The Indianapolis Star wrote about Daniels' announcement and included this paragraph:
If these are his accomplishments, then let us hit him over the head with them until next November.Daniels talked briefly about what he considered accomplishments so far, including erasing a big budget deficit, imposing higher ethical standards in state government, creating more jobs and paving the way for many new highway projects.
Indiana budget have always been a tricky thing to talk about. Even with our state constitution banning deficit spending, decades ago the General Assembly found ways to finance things off the budget so that the budget was balanced. Daniels' budget is probably no worse than any other - just as Kernan's was not any better than anyone else's.
What Daniels wanted to ignore in 2004 (and we Democrats failed to point out to him) was that any budget in Indiana has been a bipartisan budget - the Republicans have controlled Indiana's Senate most of my life. The Democrats get the House every so often.

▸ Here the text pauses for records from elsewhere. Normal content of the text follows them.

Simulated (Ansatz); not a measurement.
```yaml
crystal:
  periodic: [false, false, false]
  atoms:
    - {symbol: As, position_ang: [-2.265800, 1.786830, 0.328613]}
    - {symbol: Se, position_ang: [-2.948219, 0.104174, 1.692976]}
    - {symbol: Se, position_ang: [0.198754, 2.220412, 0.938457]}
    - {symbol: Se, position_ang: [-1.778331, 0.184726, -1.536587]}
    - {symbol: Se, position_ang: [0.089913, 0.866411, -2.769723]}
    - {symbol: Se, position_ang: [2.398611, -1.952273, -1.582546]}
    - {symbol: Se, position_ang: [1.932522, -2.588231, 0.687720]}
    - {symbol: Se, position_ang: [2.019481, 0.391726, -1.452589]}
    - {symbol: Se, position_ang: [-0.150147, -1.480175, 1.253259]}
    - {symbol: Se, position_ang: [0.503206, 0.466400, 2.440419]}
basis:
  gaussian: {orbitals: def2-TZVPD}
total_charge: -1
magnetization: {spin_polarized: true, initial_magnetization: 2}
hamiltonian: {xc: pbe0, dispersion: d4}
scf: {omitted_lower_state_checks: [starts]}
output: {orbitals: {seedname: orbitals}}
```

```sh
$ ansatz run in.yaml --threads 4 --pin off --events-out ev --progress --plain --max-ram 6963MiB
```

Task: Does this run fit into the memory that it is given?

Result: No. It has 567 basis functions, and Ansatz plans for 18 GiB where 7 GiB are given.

Higher ethical standards? How many department heads have left for ethical reasons?
More highway projects? How many have been delayed even after Major Moves? People in Muncie might have a different opinion about more highway projects being completed?
Here is how I see Daniels first term: suggests raises income tax, lets proposal die, sells of Toll Road, brings DST to Indiana, ignores mess created by DST, ignores complaints about DST and Toll Road, ethanol, lets House Republicans push anti-gay marriage amendment to state constitution, goes overseas to find jobs, Honda to build factory in Greensburg, gets Rolls Royce to stay put (or something like that), shoots off mouth about how minority Democrats are car bombers, proposes new toll roads, finds out Hoosier do not like paying tolls and taxes, keeps mouth shut for most of 2007 legislative session, and now is making television commercials about health and fitness.
Some more bits from the Indianapolis Star:
"You will hear straight talk," he said. "If our problems are severe, we will not sugarcoat them. If the solutions we believe are best for Indiana are controversial, we will not flinch in proposing them."
Straight talk? That would be interesting from this guy. He makes the decisions and tell us to take them. So far, he has not only flinched from his controversial solutions that might be best for Indiana. Those proposals were:
- Reforming local government - getting rid of township government
- A state constitutional convention - mentioned briefly in first campaign and disappeared.
- Genuine property tax reform.
I want to add education to the list of proposals avoided by Mitch Daniels. Not that I think education is controversial and so it is not on the list above. It could be if Daniels (and our other state leaders did what I propose for Daniels) would use his pulpit as a bully pulpit for change in this state. Any real change in this state requires a change in how we view education. I see too many people still who think that a high school diploma suffices for good employment. Too many people who tell their children that a college education is good for nothing real.
Daniels could attack that thinking but has not. Why not? Is Hoosier culture really something too big for him to attack? Or is this outside of his definition of change? If so, then why is only privatization within that definition?
I do want to pick apart this paragraph:
Daniels said many Democrats had embraced his agenda of change, but Jennifer Wagner, spokeswoman for the state Democratic Party, said many had not.If Daniels is saying that Democrats want a change in this state, then he is probably more correct than he usually is in his pronouncements. I am one Democrat who wants to see better jobs, a diversified economy, less of a brain drain and more encouraging of local talent, maybe an overhaul of state government from top to bottom so that it reflects 2007 more than 1851, and a Democrat as Governor in 2009. (I would also like to see the end of class basketball and those who dreamt up that idea cast out from Indiana forever, but I am not holding my breath on that.)
Since I doubt Daniels meant his pronouncement as I just interpreted it, he must think that Democrats adhere to his agenda. That is so outrageous to make me think one of these solution must be true: 1) Daniels does not read his poll numbers because he is an idiot; 2) knows The Truth from another source such as voices in his head which makes him as delusional as his former boss in Washington, or 3) he still is smoking pot. One more just can to my mind: the heat got to him.
I do not think that majority of Republicans like Daniels' agenda of change for change's sake, his belief that calling something change (or good or what positive term you can remember him using for errant nonsense if viewed objectively) makes it a change. I cannot believe that anyone can find a Democrat buying into Daniels' agenda. That is how I interpret, Jen Wagner's response - that we Democrats want change but not what Daniels' calls change.
Consider that the majority of voters here do not vote. We need to give them an alternative to Daniels. That alternative must b e something more than a Republican Lite. Yes, that worked for Evan Bayh but time has passed for being content with just being elected. That attitude encourages apathy when needing action.
We need better ideas expressed better than how Daniels expresses his ideas. Daniels can be beat. It just will take some work.